Saturday, November 3, 2012

MONSTERS, DEMIHEROES, AND OTHER WILLING BEASTS

In this essay I said:


In WORLD AS WILL AND REPRESENTATION, Schopenhauer distinguishes between "intuitive" and "abstract" representations: humans share "intuitive representations" with other animals, in that they are based in the body's "percepts." But humans alone have the power to conceive "abstract representations," for humans alone can base representations in "concepts." I will use this basic opposition here, though I'll substitute "intellectual" for "abstract" purely for euphony.


A little later "instinctual" took the place of "intuitive," but I don't think I adequately explained that these representations are not inherent in the hearts and minds of the characters themselves, which is a mistake I find in the opinions of other genre-sussers cited in that essay, such as Jeff Rovin and S.C. Butler.  Rather, these Schopenhaurean representations are narrative patterns imposed upon those characters by their respective authors, irrespective of how "intellectual" or "instinctive" the characters themselves may be.



So I am not claiming that the character denoted as a hero must be intellectual, nor that the character denoted as a demihero must function by instinct alone.  The willing aspects of the characters are to be found in the narrative functions given the characters by their authors, not in the personalities of characters themselves. 


In this essay I defined Vincent Price’s character Dr. Craven as a demihero, saying that he was defined by "instinctive will."  This doesn't mean that instinct alone rules the character; rather, it rules the pattern of his narrative.  Craven is certainly more intellectual than many of the characters that qualify as heroes.  Craven is governed by “instinctive will” because even though he makes a heroic effort to oppose the villain of the story, he doesn’t become a hero.  He remains defined by his own personal goals alone, without any hint of a transcending altruism.

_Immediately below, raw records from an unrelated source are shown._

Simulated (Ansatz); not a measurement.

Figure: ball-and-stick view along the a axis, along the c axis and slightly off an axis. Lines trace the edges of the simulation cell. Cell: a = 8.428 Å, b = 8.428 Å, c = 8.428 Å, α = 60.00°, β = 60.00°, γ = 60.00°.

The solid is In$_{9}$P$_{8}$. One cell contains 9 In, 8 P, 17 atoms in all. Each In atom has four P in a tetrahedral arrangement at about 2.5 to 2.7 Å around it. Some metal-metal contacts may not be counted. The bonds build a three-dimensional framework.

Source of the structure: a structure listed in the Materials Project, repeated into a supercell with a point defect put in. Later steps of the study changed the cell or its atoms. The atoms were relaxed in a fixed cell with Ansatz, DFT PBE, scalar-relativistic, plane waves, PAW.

I’ve defined the persona of the “monster” as the generally negative counterpart of the demihero.  Usually the monster is also defined principally by self-preservation, whether the creature is destructive on a large scale (Godzilla) or covets some forbidden prize (King Kong).  Self-preservation and endurance also typify even benign monsters, like Man-Thing, of whom I said in D IS FOR DEMIHERO PT 3: 

A comics-series like MAN-THING portrays its monstrous protagonist doing good not as a conscious act but in response to instinctive tendencies. 
 

And yet there are monsters who do good as a conscious act.  A prominent example is the Incredible Hulk.  In Peter Coogan’s 2006 SUPERHERO: THE SECRET ORIGIN OF A GENRE—referenced here—he denies that Buffy the Vampire Slayer can be a superhero due to his method of “genre exclusion.”  Yet he doesn’t disallow the Incredible Hulk from superherodom despite that character’s clear alliances to the horror-genre.  And he’s correct in the latter instance.  The Hulk, though a character with no more than a brutish intelligence, exemplifies the same “intellectual will” in his narrative function, in that his authors emphasize that he makes conscious choices to battle evil.  While there are various stories in which the Hulk himself proves an unwitting menace to humanity, it’s far more typical to see him engaged in combat with outright villain-antagonists. The Hulk even has a "rogues' gallery," which is atypical for the majority of monsters of purely kenotic orientation.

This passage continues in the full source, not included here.